How to Grill the Best Steak
The most foolproof way to grill the best steak? It’s not complicated—it’s about small details, like a picking the best cut, air-drying in the fridge, and making an herb butter sauce for basting. Fire up the grill!
My goal with this recipe was to create a grilled steak that would make a novice look like a master, and a master look like her backyard flame-created opus was mere child’s play.
Grilling the Best Steak
I wanted a juicy steak with a nice crust that was big enough to slice and serve family style, and that had a little finesse.
While cooking, I basted the steak in an herbed butter sauce. The sauce added a fresh, light flavor that balanced the richness of the meat. In the end, I had a steak everyone raved about, and that felt special but not overly fussy. It was the perfect main course for my Fourth of July party plans.
WHICH CUT OF STEAK IS BEST FOR GRILLING?
When I first started working on this recipe, my top contenders for the steak were the ribeye (no bone), the rib steak (same cut as the ribeye but with the bone), the porterhouse, and the T-bone.
Any of those cuts will taste great grilled due to the significant marbling of fat, which leaves the meat tender, and flavorful. Let’s take a closer look at each:
- Ribeyes vs. Rib steaks: A ribeye has the bone taken out; a rib steak, also known as a bone-in ribeye, is a ribeye with the bone in. Due to its extensive marbling, this cut cooks beautifully on the grill, bone in or out. Trim the thick fat from the outside edge—leaving it on will cause flame flare-ups that can give your steak an unpleasant burnt flavor. Don’t worry, trimming it off won’t result in lost flavor!
- T-Bones vs. Porterhouses: People often confuse these two cuts, which is understandable because both cuts come from the loin (behind the ribs of the cow) and both have a T-shaped bone with meat on both sides. But porterhouses are larger and actually have more of the tenderloin than the T-bone. The U.S. Department of Agriculture’s Institutional Meat Purchase Specifications say the tenderloin of a porterhouse must be at least 1 1/4 inches thick at its widest, while that of a T-bone must be at least 1/2-inch.
Ultimately, I chose to use ribeye steak for its flavor, size, and the lack of bone — I wanted to slice and serve this steak family-style, and the fact that it doesn’t have a bone makes that easier.
The ribeyes I used to test this recipe were 1 1/2 inches thick and weighed in at a whopping 1 1/4 pounds each. Because this cut has extensive fat marbling, it stays tender and tastes great after grilling. A steak this size is also ideal for serving two people, which means less meat to manage on the grill at one time.
I chose to use a thick cut because of its forgiving nature for a newbie at the grill—it’s pretty easy to overcook a 1-inch steak, but adding just a half inch can give you some extra leeway when you’re first mastering the technique.

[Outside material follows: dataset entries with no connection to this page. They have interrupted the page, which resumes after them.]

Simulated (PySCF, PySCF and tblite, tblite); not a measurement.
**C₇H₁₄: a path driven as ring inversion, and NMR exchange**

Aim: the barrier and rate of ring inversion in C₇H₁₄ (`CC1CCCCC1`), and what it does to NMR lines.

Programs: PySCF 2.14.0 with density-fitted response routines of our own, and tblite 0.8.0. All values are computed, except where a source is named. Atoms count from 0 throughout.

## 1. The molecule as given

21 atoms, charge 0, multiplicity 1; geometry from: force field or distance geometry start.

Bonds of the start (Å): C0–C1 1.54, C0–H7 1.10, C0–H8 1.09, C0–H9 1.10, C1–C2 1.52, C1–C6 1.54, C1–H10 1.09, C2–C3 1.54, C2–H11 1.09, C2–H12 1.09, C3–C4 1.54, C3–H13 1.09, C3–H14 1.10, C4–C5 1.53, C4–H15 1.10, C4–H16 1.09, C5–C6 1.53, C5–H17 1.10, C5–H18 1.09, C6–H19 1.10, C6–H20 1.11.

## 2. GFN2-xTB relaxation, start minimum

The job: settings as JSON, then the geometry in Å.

This being said, a big bone-in steak is an impressive sight and beautiful on a plate. Bone in or bone removed, it’s up to you!
AMP UP THE FLAVOR WITH BUTTER SAUCE
When I first began work on this recipe, I tried dry rubs, oil, and simple salt and pepper. All of these are wonderful things to put on steaks, but I felt like it needed more. (I had Fourth of July in mind, and I wanted to make it special but not complicated.)
I settled on basting the steak with an herbed butter sauce. First, because butter. Second, because I have an extensive herb garden and it didn’t require a trip to the store. I was worried that the butter might burn on the grill, and leave an acrid flavor, but it didn’t.
It was pure deliciousness. The herbs added complexity without masking the meatiness of the steak.
ADVICE FROM GRILLING EXPERT STEVEN RAICHLEN
Deciding the flavor and the cut I wanted was the easy part. I turned to grilling expert Steven Raichlen, founder of BBQ University, television host, and the author of more than 30 books on the topic of grilling, on how best to set up my grill.
He generously took my phone call while on tour promoting his most recent book release, Project Fire.
CHARCOAL OR GAS GRILL FOR STEAK?
Charcoal or wood-fired grills are always the best choice for grilling steaks because of the additional flavor and charring they provide. If you have a charcoal grill, you also can add different kinds of wood to the fire to contribute smokiness and enhance the overall flavor of the meat.
Don’t worry—you can still cook a great steak on a gas grill. If using gas, open the lid, turn on the gas, and light the grill. Don’t light the grill with the lid closed; gas can build up inside the grill and create an explosion.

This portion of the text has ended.